Data Processing Architectures
Lambda & Kappa
Modern data processing platforms need to process real-time streaming events in addition to more traditional data pipelines. Deciding on the right architecture, Lambda or Kappa is an important step in the direction of a good platform strategy.
Design goals for Data processing Architectures:
- Read consistent data
- Read incrementally from large tables/datasets
- Rollback
- Capability to replay historical events
- Handling of the late arrival of data
Let us see the two architectures.
Lambda
Lambda architecture is a hybrid (stream & batch) approach to processing Big Data. The lambda architecture itself is composed of 3 layers:
- Batch Layer — Process data at regular intervals
- Stream Layer — process data not included in the last batch window
- Serving Layer — unified layer to get data from batch and stream


Pros
- The batch layer of Lambda architecture is fault tolerant as it uses distributed storage.

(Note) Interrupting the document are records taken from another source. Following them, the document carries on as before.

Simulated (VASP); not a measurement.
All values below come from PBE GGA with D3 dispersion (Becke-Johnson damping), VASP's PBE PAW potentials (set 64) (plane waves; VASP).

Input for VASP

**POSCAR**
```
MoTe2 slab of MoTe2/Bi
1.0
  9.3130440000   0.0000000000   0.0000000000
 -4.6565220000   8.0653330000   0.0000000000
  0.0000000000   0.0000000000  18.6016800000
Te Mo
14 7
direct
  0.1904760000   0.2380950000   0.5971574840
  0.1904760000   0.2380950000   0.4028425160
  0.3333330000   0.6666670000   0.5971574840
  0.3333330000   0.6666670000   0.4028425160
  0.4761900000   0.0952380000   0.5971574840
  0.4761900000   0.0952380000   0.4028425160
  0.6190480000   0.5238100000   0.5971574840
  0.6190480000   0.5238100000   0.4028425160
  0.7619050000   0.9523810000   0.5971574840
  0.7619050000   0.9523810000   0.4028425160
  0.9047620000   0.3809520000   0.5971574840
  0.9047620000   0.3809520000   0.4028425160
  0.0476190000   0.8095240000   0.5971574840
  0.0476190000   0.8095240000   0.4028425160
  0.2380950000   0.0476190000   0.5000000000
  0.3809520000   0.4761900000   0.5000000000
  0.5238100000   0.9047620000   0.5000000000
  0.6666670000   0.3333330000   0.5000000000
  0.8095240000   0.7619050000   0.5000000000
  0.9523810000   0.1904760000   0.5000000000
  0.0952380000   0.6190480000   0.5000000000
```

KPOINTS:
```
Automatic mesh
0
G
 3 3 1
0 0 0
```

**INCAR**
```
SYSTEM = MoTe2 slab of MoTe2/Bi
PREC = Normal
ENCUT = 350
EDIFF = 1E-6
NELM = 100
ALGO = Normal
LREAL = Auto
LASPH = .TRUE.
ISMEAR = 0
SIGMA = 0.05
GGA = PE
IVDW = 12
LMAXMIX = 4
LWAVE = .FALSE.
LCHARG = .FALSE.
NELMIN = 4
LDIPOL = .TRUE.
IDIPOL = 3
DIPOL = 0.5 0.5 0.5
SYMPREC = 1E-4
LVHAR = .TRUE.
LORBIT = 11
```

- It gives a balance between speed and reliability.
- Since stream and batch are separate we can scale them individually.
Cons
- Coding overhead.
- It re-processes data from the stream in the next batch cycle.
- Difficult to migrate.
Kappa
Kappa Architecture is considered a simpler version of Lambda Architecture.
In Kappa, Everything is a stream.
Kappa Architecture performs both real-time and batch processing with a single technology stack (streaming). In this design incoming series of data is first stored in a messaging engine like Apache Kafka (similar tools can also be used like Pulsar, Kinesis, and EventHub). A stream processing engine will read the data and transform it into the desired format, and store it in an analytics database for end users to query.


In Kappa architecture, Reads and writes are decoupled. The read & write model is just a projection.
Pros
- Less code overhead, as a single processing stack is used
- No duplicate processing of events
- Queries only need to look at a single view, no need to create a unified view.
- Kappa architecture is implemented at companies like Twitter, Uber, Netflix, Disney, and Shopify. So there is good documentation and practical experience to start with.
Cons
- Need complex setup to handle duplicate events, cross-referencing events, or maintaining order.
- Difficult backfilling, but with new table formats like Iceberg, it is straightforward.
- Need to implement a global watermark.
- Usual metadata solutions cannot be used for governance.
Kappa is not a replacement for Lambda, it is an alternative for cases where the active performance of the batch layer is not necessary for meeting the standard quality of service. In most cases, you will start off with lambda layers and spin off some use cases best suited to Kappa architecture.